Of course, the subject of “plumbing” might not be book at all; it might be that she spent that year plumbing and searching, that when she announces that it took a lifetime to weep, she refers both to the book and to her own sudden access to her sadness. But it is no good to ignore the chief meaning of “plumbing”: “Now in one year, I have both published a book and [perhaps with the sales] installed indoor plumbing—it took a lifetime, and now in joy at having done all of that I will weep a deep trickle” or else “installed indoor plumbing—it took a lifetime to weep; a deep trickle,” with the last phrase standing as a sort of imagistic contrast, the trickle of plumbing similar to, but not the same as, the weeping. Or else, near to the first, “installed indoor plumbing—to get it took me a lifetime in order to weep a deep enough trickle of feeling to publish the book and install it.” Or: “installed indoor plumbing—it took a lifetime; and now, to weep a deep trickle” with both trickle of urine and of tears in mind.
The trickle of tears are deep because the sadness is real and profound; the trickle of urine is deep because the plumbing passes the urine to greater depths than before. It might be thought absurd to suggest that she is implying she weeps a trickle of pee, but it is a sort of humor that I think belongs in her poetry: the very real relief at having achieved some success coinciding with the relief of urination, a relief so great as to feel like weeping; why can “weep” not be a metaphor in this way? It would not lower the dignity of tears, so many of which are false, but would instead acknowledge the dignity of the needs of life, the real goodness of plumbing, which also seems like something Niedecker would do. The clearest objection to a trickle of urine lies in the force of expulsion: “trickle” is so meager, and even suggests an unhealthy viscosity. But that is only to admit a simultaneous comedic and pathetic bathos into the image: and after a lifetime seeking relief, only a trickle. It could also be that the trickle is not the urine as it passes from the body, but as it runs along the depths of the plumbing works.

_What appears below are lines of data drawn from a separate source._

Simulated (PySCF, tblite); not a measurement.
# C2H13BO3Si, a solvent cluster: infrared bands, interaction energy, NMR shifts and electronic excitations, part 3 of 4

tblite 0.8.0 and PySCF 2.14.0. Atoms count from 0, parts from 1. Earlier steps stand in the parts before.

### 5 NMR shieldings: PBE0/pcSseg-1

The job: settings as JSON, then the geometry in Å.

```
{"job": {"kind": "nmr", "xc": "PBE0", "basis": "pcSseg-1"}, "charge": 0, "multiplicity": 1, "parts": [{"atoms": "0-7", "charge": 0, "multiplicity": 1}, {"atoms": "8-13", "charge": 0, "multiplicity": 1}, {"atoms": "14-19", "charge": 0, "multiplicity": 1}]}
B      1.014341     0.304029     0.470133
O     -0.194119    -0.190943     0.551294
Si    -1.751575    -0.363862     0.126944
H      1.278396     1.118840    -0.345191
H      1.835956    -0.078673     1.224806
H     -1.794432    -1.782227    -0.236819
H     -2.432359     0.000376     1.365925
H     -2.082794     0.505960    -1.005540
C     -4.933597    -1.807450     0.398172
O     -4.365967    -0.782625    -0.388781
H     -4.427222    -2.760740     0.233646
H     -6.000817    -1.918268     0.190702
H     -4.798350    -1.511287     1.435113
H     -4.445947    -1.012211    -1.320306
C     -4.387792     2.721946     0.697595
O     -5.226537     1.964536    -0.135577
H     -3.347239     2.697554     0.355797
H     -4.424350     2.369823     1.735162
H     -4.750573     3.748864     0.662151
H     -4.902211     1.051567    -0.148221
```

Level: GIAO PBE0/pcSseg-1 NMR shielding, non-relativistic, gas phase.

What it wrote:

There is another sense of “plumbing” in play: she might refer to plumbing as something accomplished separately from the book, so that it is not the book that is doing the plumbing, but she might still mean something inward, so that it is “inner plumbing” as well as “indoors plumbing.”( I would like, of course, to think she means both). The accomplishment of having sorted out the inner plumbing of her feelings, in the same year as her book, allows her to weep the deep trickle. If you put all of the possibilities together, the result is quite complex to summarize but they easily co-exist and reinforce: the book is a form of weeping that took a lifetime, so is the inner plumbing of her feelings that might be a consequence of the book, or else might be the work done by the book, and the very the lines of the book, with the various senses of plumbing, and the plumbing might also be material success, a household necessity achieved after a lifetime, a cause for weeping, in both urine and tears. “Plumbing,” though, cannot help but suggest the toilet and the relief is heard in the onset of “now,” the poem itself running its course like a stream of urinary excretion. Not quite the excremental imagination, but poetry as both waste and necessity.